The Task
This document is presents the report from analysis conducted on Primary Education for the Ministry of Education (MINEDUC) in Rwanda. This report mainly focuses on rural and urban areas in
source of the data: here
The code below illustrates on how to load packages needed for the analysis
#load package
library(tidyverse)
library(tidyr)
library(broom)
library(purrr)
Then we read in the data using the link to avoid wasting space and increase spead using tidyverse read_csv
data <- read_csv("https://raw.githubusercontent.com/vmandela99/laterite-interview/master/laterite_education_data.csv" )
Introduction
The first task would be to clean the names, check for missing values, undestand the column names, check the data types and, also make sure that the data is in tidy format.
The following code is for renaming the columns for the to have meaningful names
## rename the variables
names(data)
r_data <- data %>% rename(Sex = s1q1,
Age=s1q3y,
region_class = ur2012,
Father_alive=s1q13,
Mother_alive = s1q14,
health_prob=s3q4,
Grade_2012=s4aq6a ,
Grade_2013=s4aq6b ,
sch_attended_prev_yr=s4aq8,
prob_in_sch=s4aq9,
edu_expenses=s4aq11h, paid_edu_expenses_year_end=s4aq12 ,
sch_days_missed=s4aq14,
why_not_attending_sch=s4aq15,
why_leave_sch=s4aq17,
can_read=s4bq3,
can_write=s4bq4,
can_calculate=s4bq5,
farm_work=s6aq2)
Then we define the missing values as NAs then remove them from the two variables. But this is always advisable after you have inquired from other departments why the data is missing in the first place. Beware that some missing data can not just be deleted, instead there are a couple of imputing techniques that we discuss the upcoming blogs. For now we illustrate how to delete them.
data <- data %>%
na_if("") %>%
filter(!is.na(Grade_2012),!is.na(Grade_2013))

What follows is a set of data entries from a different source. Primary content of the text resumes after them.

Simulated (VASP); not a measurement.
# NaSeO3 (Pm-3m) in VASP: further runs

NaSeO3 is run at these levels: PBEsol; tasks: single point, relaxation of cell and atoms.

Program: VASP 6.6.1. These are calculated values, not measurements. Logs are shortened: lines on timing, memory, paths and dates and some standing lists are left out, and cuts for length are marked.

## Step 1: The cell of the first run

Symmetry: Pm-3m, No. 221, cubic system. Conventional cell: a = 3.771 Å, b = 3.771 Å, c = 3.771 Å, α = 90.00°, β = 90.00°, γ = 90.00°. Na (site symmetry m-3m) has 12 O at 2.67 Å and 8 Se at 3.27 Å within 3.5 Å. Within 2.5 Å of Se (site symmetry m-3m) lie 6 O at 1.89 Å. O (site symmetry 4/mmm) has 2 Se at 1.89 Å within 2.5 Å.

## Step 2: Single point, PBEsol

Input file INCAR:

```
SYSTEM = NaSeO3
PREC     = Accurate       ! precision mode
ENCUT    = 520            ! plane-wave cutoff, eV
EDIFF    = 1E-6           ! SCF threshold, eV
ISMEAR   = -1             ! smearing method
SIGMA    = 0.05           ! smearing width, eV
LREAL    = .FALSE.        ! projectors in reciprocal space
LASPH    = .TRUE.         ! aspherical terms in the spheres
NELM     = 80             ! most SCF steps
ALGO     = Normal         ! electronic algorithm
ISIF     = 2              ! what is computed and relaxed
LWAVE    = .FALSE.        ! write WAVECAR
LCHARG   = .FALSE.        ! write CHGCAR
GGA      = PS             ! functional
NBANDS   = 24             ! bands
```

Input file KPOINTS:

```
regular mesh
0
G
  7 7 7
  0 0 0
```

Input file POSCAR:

This report investigates the causes of repetiton in primary education. Rural area here mean that the setting of the school location has low standards of living status and low population to infrastructure ratio while urban is the opposite.
Descriptive analysis
Provinces
The report was mainly done in Rwanda where 5 provinces were considered. The provinces were Kigali city, Southern province, Western province, Northern Province and Eastern province. The table below summarises the percentage distribution of students from each province. Kigali city had 22.15 percent which was the highest numbers from a province in this study. However, the rest of the provinces had a nearly similar number with Southern province having the lowest number of students at 17.1 percent.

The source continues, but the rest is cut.